I've had several different
FTE's, but one in particular stands out in my mind.
After I graduated college, I had a difficult time getting a job. Part of it was my inexperienced, entitled attitude. I was also upset about not getting a positive response from my 'dream job'. I tried a bunch of things. I also put some really dumb, irrelevant things in my various resumes. Things that, if I saw them today on the other side, I would immediately bin the resume for.
So, not happy with my job options but sitting on a 'good' job offer, I decided to pursue a PhD.
My professor wasn't even there for the summer. His guidance? Just read a bunch of white papers. For months. And do some programming of X.
It bored me to tears. I was rudderless and getting depressed. I thought most of the academic papers were bullshit about nothing practical (they were). I hated coming to the lab and working. I would dream of anything else. Entrepreneurship, a real job that paid 3x as much as graduate school, you name it.
One of the many things he told me was "You need to work on your thesis, but keep in mind, if you're lucky, only two people will read it. You, and maybe me if you're lucky."
Several things lead to my breaking point. One, was we had a meeting with another graduate student. He had already produced 3 actually useful, relevant papers. He was using a much less complex, off the shelf, software to test his ideas. He didn't have to use an obtuse, outdated Java based program that his professor had designed himself, like I did.
After the meeting, my professor said "don't worry about him...he's very smart". I gave him a strong WTF face. Who am I, then? Graduated top of my class, in a PhD program. Does that mean I'm not smart?
Then he asked me to work on something. I told him it would take me a month to do it his way, but less than a week if we just used the OTS software. To test the idea. He didn't care about it. He took my suggestion as a sign of disrespect and insubordination (he was the conservative Indian type boss).

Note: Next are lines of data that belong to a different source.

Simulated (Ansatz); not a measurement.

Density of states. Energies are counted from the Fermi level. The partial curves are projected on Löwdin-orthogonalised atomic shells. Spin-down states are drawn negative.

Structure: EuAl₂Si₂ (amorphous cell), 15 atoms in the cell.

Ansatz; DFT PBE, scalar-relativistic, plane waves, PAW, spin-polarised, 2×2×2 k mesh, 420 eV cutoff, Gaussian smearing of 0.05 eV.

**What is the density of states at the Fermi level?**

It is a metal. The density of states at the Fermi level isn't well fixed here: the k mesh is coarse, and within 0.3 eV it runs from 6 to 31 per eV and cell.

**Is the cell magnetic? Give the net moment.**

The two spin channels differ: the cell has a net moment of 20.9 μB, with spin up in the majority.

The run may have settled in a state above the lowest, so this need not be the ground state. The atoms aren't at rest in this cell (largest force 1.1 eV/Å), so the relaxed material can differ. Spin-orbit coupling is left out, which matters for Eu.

That week, I decided I had enough. I told him I was quitting. I had no plan other than to desperately apply to jobs, I just couldn't stand him, his face, and the PhD program.
During the exit interview, he told me: "You know,
all of my white students end up quitting, but the Indians and Asians commit and stay the whole time." I chuckled.
"Oh, so we're going there?"
"Your Indians and Asians stick around and work for you because they have to.
They are slave labor. If they don't listen to you or they piss you off, you fire them and they get kicked out of the country."
"I don't have that problem. I can get a job that pays 3x as much, accomplish things that people care about, and won't have to write a thesis that nobody will read."
I actually ended up getting an interview with my dream job, but had a bunch of other 'interesting' things happen along the way. Moved across the country, and have been employed since.
He told me all kinds of shit that just wasn't true. He had spent an entire 2 years outside of academia his entire career. And that nobody without a PhD can ever design anything.
Hahahahaha.
Just for fun I decided to look up his salary because it's public record. I made more than him almost half a decade ago. That makes me feel fantastic.